Winning endorses a brand and does wonders for your marketing, says Steve Dunne, chief executive of Digital Drums
You can’t have helped but notice that it is awards and conference season in the travel industry.
And the travel awards season, which seems to run from September to about March, bears, in many ways, a more than passing resemblance to the FA Premier League in terms of the number of fixtures, media coverage, social media debate, celebration and commentary it produces.
For many, of course, awards events are an enjoyable part of the industry calendar. They recognise success, are good for team morale and allow for networking, a much-maligned and often underrated part of doing business.
Additionally, they often enable the sector to give back by tying up with charities through auctions, bids and fundraising.
However, for others, awards events can be seen as a bit of excessive self‑indulgence by the sector – a sort of mutual back-slapping ceremony where the hailed hero brands of the industry are sometimes at odds with their public personas and reputations.
I’ve even had clients who say awards are a waste of time. ‘‘Don’t focus on winning them for us,” they tell me.
Marketing magic
When I hear that, I always have the same response: perhaps they don’t matter – until you win one.
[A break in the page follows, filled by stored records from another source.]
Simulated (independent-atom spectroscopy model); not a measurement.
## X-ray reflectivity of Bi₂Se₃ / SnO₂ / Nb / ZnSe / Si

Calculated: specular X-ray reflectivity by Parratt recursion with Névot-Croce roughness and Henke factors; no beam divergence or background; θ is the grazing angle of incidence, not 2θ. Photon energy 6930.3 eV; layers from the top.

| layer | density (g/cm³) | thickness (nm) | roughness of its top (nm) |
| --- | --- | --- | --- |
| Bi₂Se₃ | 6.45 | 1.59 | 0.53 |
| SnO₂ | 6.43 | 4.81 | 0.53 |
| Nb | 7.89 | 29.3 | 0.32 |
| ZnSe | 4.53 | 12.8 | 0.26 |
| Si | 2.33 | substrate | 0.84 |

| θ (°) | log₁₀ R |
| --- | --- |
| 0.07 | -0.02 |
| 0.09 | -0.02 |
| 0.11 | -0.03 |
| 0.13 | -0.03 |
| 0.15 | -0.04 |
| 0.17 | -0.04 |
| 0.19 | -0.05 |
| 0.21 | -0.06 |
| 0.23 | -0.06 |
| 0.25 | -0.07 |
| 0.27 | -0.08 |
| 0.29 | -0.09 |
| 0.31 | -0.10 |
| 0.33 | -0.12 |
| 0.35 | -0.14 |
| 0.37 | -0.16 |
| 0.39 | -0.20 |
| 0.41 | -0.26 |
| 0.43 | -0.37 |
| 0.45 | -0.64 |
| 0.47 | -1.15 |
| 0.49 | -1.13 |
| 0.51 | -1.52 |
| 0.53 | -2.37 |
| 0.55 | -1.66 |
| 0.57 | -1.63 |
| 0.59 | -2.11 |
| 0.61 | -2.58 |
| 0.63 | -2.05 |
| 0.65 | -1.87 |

From a marketing perspective, awards are incredibly important. And that has nothing to do with vanity or ego, networking opportunities or a good night out.
For brand building, marketers always talk about vision and mission statements. They focus on brand values and a customer proposition.
But how do they support the claims of the brand to be green, customer‑focused, innovative or caring? How does a travel brand prove its strapline of ‘We Try Harder’ to the public, particularly a public that may never have experienced that brand?
Glowing endorsement
Awards are a vital ingredient in how marketers support the brand proposition. And they act as a vital marker for the consumer facing a vast array of choice when it comes to choosing who to buy from.
If an airline claims to offer a continent’s warmest welcome and then wins a ‘best airline’ award to that continent, it cements that claim through the strongest endorsement of all – the acknowledgment of peers and public.
And, in a world where trust is hard to come by for brands, that endorsement matters. It is proof that the marketing strapline, the chief executive’s comments or the advertising slogans are more than just words – an award shows the brand really does walk the talk.
Becoming an award-winning travel brand should not be a throwaway line in a marketing plan. It’s not a “nice to have” or a good excuse for a night out but a vital contributor to growing the business.
So, no matter what segment of the sector your brand occupies, strive for it to be an award-winning business – it very much matters to the customer and who they chose to buy from.